When we encounter the works of Dickens, Waugh, Eliot, and O’Connor; Beethoven, Mozart, and Tchaikovsky; Da Vinci, Rembrandt, and Picasso, we are amazed at the abundance of creativity, far surpassing that of “mere mortals”, art so sublime, so beautiful, so moving, that we can only marvel at it.
So why do misery, lost-ness, and even depravity, so often accompany this creative gift? We have all read about immensely talented artists—in the broad sense of the word—who have committed suicide, or destroyed themselves with alcohol, drugs, vendettas, sexual misadventures, and perversions. When we examine their work in relation to these behaviors, we cannot help but be perplexed by the juxtaposition of beauty and ugliness.

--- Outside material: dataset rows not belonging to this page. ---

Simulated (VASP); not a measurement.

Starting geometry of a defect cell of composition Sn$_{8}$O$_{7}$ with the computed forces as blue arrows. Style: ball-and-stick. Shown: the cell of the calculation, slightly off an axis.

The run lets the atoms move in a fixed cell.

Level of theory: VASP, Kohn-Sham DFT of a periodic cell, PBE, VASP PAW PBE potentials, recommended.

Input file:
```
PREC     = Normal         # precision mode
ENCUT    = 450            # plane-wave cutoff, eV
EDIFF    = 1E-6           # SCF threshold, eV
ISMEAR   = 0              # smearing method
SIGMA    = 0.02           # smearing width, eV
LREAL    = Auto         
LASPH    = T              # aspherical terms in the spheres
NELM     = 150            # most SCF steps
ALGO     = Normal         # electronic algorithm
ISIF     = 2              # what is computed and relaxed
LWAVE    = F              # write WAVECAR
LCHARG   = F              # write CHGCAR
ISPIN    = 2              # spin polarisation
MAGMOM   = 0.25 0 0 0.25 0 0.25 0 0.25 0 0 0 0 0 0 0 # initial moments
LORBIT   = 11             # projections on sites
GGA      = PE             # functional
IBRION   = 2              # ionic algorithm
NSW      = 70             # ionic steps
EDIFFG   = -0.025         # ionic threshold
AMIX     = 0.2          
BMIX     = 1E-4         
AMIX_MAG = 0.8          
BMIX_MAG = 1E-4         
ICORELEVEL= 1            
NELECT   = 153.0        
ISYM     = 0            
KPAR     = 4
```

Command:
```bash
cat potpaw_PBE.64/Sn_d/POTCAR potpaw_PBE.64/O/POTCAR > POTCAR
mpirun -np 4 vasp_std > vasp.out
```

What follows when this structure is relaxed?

One might say that with abundant gifts come abundant perils. Looking into individual hearts isn’t possible, but the phenomenon is so common that it begs examination. One interpretation is that human gifts—“consolations”, have corresponding burdens—“desolations”, just as rain that produces lovely flowers also produces weeds. Artists have vivid imaginations, vivid memories, and vivid intuitions, but along with these gifts come looking glasses and rabbit holes, into which they often fall and lose their way.
Interior and exterior trials plague these abundantly talented artists. We might liken the interior trial to pouring a rich fermenting wine into a wineskin. What comes out may be a delicious wine, but the fermentation process can also produce eruptions and leaks, and may even cause the wineskin to burst apart. As to the exterior trial, the fame, notoriety, and demands that come from producing publicly lauded art may be more than the artist has bargained for, or is capable of experiencing without losing his bearings. Like Eliza Doolittle, many are uncomfortable in this new public world, but they are averse to going back to selling flowers, to a life of anonymity, just writing or drawing or composing for themselves and a few others. The combination of these interior and exterior trials may produce a life that spins out of its proper orbit and goes careening through space until it is lost, or smashes into another out-of-control life.
So how are some of these abundantly creative people able to avoid being consumed or annihilated by this creative fission?
As related in a recent Washington Post review of The Mockingbird Next Door, a book about Harper Lee and her sister, the author, Marja Mills, asks both sisters and their friend (and pastor) why Harper Lee never wrote another novel. Because, Mills was told, it was hard to live up to the “impossible expectations” engendered by To Kill A Mockingbird. Furthermore, Harper Lee hated the publicity and public attention—the exterior trial that brings so many to their knees. Lee’s childhood friend, Truman Capote—her character, Dill, was based on Capote—didn’t possess such self-knowledge and wisdom, with Lee stating, “He thought the rules that apply to everyone else didn’t apply to him.” Doesn’t this sum up why so many, including those with an abundance of creativity, crash and burn?
“But we hold this treasure in earthen vessels that the surpassing power may be of God and not of us.” When we—earthen vessels—try to appropriate this treasure, this surpassing power, to ourselves, bad things happen. Tolkien depicted this in the contrast between Gandalf and Saruman; the one using his wizardly power—in trust, as it were—to benefit others, while Saruman uses his power for self-aggrandizing and, ultimately, destructive ends.
Haven’t we witnessed the regulating power of this truth in the lives of many artists of faith? Not to say that these are spared the trials that accompany the creative gift, but they have a point of reference—a reality, a truth—that artists lacking a transcendent perspective do not possess and cannot comprehend. They know that the wineskin of their human nature cannot accept an overabundance of fermenting wine, and they know that their ultimate destination is neither the Ascot Racecourse nor Covent Garden.
The creative seed can fall on the path, on rocky ground, among thorns, even within the same person, but with virtue, and the cooperation of the human artist with the sower—even when this cooperation occurs sporadically or later in the artist’s life—the seed may bear abundant fruit.